I conclude with some confidence that it is inappropriate to read § 922(a)(33)(B)(i) in a vacuum without considering all of this prior counsel from the Supreme Court. Congress has expressly narrowed the class of individuals for whom a § 922(g)(9) prosecution may arise to those defendants who were represented by counsel or who knowingly and intelligently waived the right to counsel in the case and who had a jury trial or knowingly and intelligently waived that right (if there was one available under state law). That means that the federal court will necessarily be called upon to pass on the constitutional sufficiency of a final state court judgment in some instances. 8

Therefore, I think it is fair to read Parke as permitting the court to fashion a reasonable procedure for addressing the question, one that can put some onus on the defendant to produce evidence that his waiver of counsel and/or a jury was not knowing and intelligent. However, under § 922(a)(33)(B) the United States must prove in the first instance not only existence of the conviction as was statutorily mandated by Kentucky in the Parke case, but also in the first instance show the existence of an intelligent and knowing waiver of the right to counsel and a jury trial as has been mandated by Congress. Only then does the United States have a presumptively valid conviction that meets the statutory definition.

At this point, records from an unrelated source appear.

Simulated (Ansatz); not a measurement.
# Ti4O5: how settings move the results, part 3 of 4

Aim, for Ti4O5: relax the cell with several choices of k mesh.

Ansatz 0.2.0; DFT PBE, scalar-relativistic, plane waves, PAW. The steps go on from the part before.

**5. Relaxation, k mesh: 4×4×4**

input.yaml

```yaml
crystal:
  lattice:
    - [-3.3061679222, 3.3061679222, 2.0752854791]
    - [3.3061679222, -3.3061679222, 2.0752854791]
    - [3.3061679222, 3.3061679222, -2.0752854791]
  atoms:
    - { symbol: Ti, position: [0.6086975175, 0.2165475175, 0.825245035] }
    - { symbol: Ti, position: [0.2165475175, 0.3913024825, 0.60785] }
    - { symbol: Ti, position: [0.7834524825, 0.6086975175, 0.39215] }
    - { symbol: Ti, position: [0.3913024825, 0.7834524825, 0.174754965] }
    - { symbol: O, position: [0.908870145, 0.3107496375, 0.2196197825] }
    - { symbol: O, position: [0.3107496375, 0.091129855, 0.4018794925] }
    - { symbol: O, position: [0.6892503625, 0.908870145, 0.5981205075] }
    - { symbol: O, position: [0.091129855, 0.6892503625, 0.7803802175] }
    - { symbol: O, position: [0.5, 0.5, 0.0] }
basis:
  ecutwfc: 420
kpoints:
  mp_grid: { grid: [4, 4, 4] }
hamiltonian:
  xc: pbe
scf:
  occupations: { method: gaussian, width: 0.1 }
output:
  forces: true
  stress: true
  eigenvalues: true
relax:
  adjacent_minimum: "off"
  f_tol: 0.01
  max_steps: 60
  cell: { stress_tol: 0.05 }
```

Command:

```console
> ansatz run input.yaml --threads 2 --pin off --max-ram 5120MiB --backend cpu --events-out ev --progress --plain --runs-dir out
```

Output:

B. What Sort of Procedure Should the Court Adopt to Make its Preliminary § 921(a)(33)(B)(i) Determination of Admissibility?

While delving into Congressional intent is not the purpose of this recommended decision, it is obvious from the language of the statute that Congress did not intend for every person convicted of a misdemeanor domestic assault to be guilty of a federal firearms offense. The universe of potential defendants has been substantially reduced by incorporating counsel/jury trial waiver provisions into the predicate offense. It is not a status crime in the same sense that possession of a firearm by a felon is a status crime regardless of whether the original felony conviction was counseled or not.

However, under the Parke paradigm the United States should not be limited to a stale or nonexistent record in meeting its burden but should be allowed to present any reliable evidence available to establish waiver. Once the United States has presented sufficient evidence to demonstrate an intelligent and knowing waiver, the burden would be on the defendant to demonstrate that the presumptively valid conviction contained an infirmity pertaining, solely, to his waiver of counsel or a jury. That approach would be consistent with existing precedent and also with the statutory language of § 921(a)(33)(B)(i). 9

With respect to the federal Constitutional inquiry into whether there is a waiver the Supreme Court has indicated that it is incumbent on the government to prove "an intentional relinquishment or abandonment of a known right or privilege." Johnson v. Zerbst, 304 U.S. 458, 468 (1938). The First Circuit has recently summarized the non-formulaic nature of the inquiry for waiver of right to counsel

It is well settled that a criminal defendant has a Sixth Amendment right to reject appointment of counsel and to conduct his own defense, provided that he makes his choice "knowingly and intelligently." Faretta v. California, 422 U.S. 806, 835 (1975) (quoting Johnson v. Zerbst, 304 U.S. 458, 464-65 (1938)); see also [United States v.] Proctor, 166 F.3d [396,] 401 [(1st Cir. 1999)]. Given the potential adverse consequences associated with self-representation, a trial judge must be sure the accused "knows what he is doing and his choice is made with eyes open." Faretta, 422 U.S. at 835 (quoting Adams v. United States ex rel. McCann, 317 U.S. 269, 279 (1942)). This court has declined to prescribe a specific warning for the trial court or a formulaic waiver for the criminal defendant. Instead, we have adopted a more contextual inquiry for determining the legitimacy of a defendant's waiver of counsel

An intelligent waiver does not require that the accused have the skill or knowledge of a lawyer. What is required, we think, is a sense of the magnitude of the undertaking and the disadvantages of self-representation: an awareness that there are technical rules governing the conduct of a trial, and that presenting a defense is not a simple matter of telling one's story. In addition, the accused should have a general appreciation of the seriousness of the charge and the penalties he may be exposed to before deciding to take a chance on his own skill. Maynard v. Meachum, 545 F.2d 273, 279 (1st Cir.1976) (internal quotation marks and citations omitted).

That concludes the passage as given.